Fog at Camp Rilea to start the day.
We got on the road at the appointed hour (9:00 am) and, unlike what we'd expected, found very little traffic. What we did find was continuous fog swirling in off the ocean. Visibility ranged from reasonable down to about 100 feet.
Mid-morning at the Nehalem River with fog coming up from the ocean several miles away.
Slightly inland farms getting the benefits of coastal fog.
We had been apprehensive about Saturday traffic, but for the first 100 miles there was hardly any. The road is narrow and twisty, though, so speed still wasn't possible. In fact, it was only occasionally possible to keep up to the 55 mph speed limit.
One more very foggy area, a good example of visibility going from "reasonable to 100 feet" in short order. All the fog was really beautiful.....my opinion, not Jim's.
Then we hit the Saturday traffic. Or maybe it's just everyday summer traffic on the coast.
Traffic was bumper-to-bumper for the last 30 miles so the 130-mile trip took us every bit of four hours. Between the fog and the traffic and the narrow streets with cars parked on them, it was a really stressful drive.
Then there was the accidental rest stop. There aren't any rest areas so we have to find places to pull off where we think we can fit....and the decision has to be made in a split second. There are suitable view points and pull-offs every so often on 101, so when Jim saw another RV off to the right just off 101, he thought it was another one of these safe pull-offs. Unfortunately, it wasn't. It was a road doing down towards the ocean, leading to who-knows-where. We were in an internet dead-spot so I couldn't pull up the map to see if we could get out by going forwards, so the only thing to do was turn around. Making a U-turn with our rig isn't easy, and backing towards a drop-off to the ocean just added to the fun. Jim did get us turned around okay and back on the right road but it wasn't something we'd choose to do again anytime soon.
Newport's Yaquina Bay Bridge in the fog.
Our campground is sort of like a parking lot but with the sites separated by dirt strips with scraggly vegetation. We can see the Yaquina Bay Bridge from our back window (pronounced Ya-kwih-na, not Ya-kee-na as I've always thought). The water and marina are right next to the campground although we can't see them from the RV.
By the time we got set up and ate lunch it was too late to do anything. Besides, we really didn't want to get back out in the traffic again. So we decided to get our least favorite chore out of the way.....laundry. We didn't start until 4:00 but figured we could get done by dinner without any trouble. Not exactly. Turned out the dryers didn't work worth a flip. Most laundromats have dryers that run for 6 minutes for $.25 so you can keep adding money until you get done. The household-type dryers here run for 45 minutes for $2.00 with no choice. After our 45 minutes were up and everything was still nearly wet, I realized the clothes were going to take hours to dry so we gave up. Everything is now spread all over the RV, hanging off the slides and the cabinet knobs and every hook and hanger we could come up with. Fortunately we had a spare set of sheets and towels or we would have had no choice but to keep on running the dryers.

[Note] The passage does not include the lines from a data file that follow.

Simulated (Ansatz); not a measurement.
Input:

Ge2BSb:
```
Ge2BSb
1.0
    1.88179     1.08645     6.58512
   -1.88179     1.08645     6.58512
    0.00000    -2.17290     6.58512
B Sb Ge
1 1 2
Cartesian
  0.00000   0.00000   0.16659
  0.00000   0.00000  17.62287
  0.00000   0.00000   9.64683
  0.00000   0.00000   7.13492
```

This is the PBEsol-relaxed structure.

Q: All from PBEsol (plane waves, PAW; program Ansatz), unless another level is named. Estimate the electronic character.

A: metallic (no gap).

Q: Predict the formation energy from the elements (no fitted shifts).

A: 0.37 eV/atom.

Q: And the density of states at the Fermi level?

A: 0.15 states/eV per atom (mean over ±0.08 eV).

Dryers are the reason doing laundry while traveling is our most detested chore. Socks and underwear and towels and sheets are all over the place. Try to find a place to hang two king size sheets up in an RV....they're hanging on hooks on the back of the bathroom door and we don't understand why Gwen hasn't tried to pull them down yet.
Don't know what we're doing tomorrow but it will be governed by which of the things on our list will be least affected by the traffic and crowds. We love the ocean and this beautiful coast, but right now the wide open spaces of Montana are looking really good.